We all change item names over the lifetime of our openhab installation.
After some time, we start to acumulate ‘cruft’ in influxdb due to that.
Question: what would be influxdb query, to return (better: delete) all timeseries which where not updated in X time (let’s say 30days shall be enough) ? Preferable ready to be deleted/dropped, but list shall be also enough.
To be clear: I do not want to delete just data older than 30d. What I’m looking for is to drop all data WHILE ONLY in items (timeseries I suppose frominfluxdb perspective) which were NOT updated in last 30d.
Replying to follow for updates also, when my zigbee sensors run out of battery, the stupid things outputs a “last update” with 100 degrees temp and 0% humidity, which throws off my measurements completely. Need to figure how to delete those….
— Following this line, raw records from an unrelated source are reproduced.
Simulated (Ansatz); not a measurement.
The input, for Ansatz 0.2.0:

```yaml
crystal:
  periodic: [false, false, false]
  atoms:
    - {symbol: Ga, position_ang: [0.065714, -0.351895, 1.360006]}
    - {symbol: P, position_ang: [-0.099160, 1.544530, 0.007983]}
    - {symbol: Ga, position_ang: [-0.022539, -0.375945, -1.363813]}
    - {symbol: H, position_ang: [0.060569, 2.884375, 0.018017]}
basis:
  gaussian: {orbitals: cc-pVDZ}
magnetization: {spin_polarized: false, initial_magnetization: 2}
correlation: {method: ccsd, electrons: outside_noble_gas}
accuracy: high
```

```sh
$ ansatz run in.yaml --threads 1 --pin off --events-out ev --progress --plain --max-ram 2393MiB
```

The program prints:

Your answer is probably best going to be found in the InfluxDB docs or forum.
Probably worth a different thread. But you can either first those out using a proxy Item or a role to only persist when the values make sense, or, as with the answer to OP’s question, look at the InfluxDB docs.
Yep, for sure. I might just brush up on my sql queries instead and hopefully it should be enough to get those values out of there.
But your idea would be great to prevent further crap from being sent to the database, thank you
I did this (think this is not on the very latest influx). Change as needed:
$ influx
> use pinelake_db.autogen
> select * from outdoorMinMaxTemp where outdoorMaxTemp > 100
this gives the range of values, you need the timestamps
> delete from outdoorMinMaxTemp where time > 1665187200000000000 and time < 1666915200000000000
Back to the original post, here’s a rough scheme for it. I’m sure there are errors, so you’ll have to double check. The influx forums will provide more accurate information.
$ influx
> use openhab_db
> show measurements (to get the list of what is in the database)
> select * from "measurement" limit 5 <-- use the name of the measurement from above
If the the time for the measurement that comes back is older than 30 days then you can do this:
> drop series from "measurement" <-- this is permanent, have a backup, and double check before running
By the way, I use a default retention policy of 1 month by default so I don’t accumulate junk in the database. Then I use a continuous query in influx to down sample into something I do keep forever. For example, I capture the max and min temperature once per day via a continuous query and keep that forever. That’s a very small amount of data so I keep all of it.
Thank you kindly @jswim788 for this queries. Due to the fact that I have a few hundreds items in this db, one by one is not an option
Looking for sth similar to JOIN sql queries to be able to feed to the drop statement measurements which do not fall in the criteria.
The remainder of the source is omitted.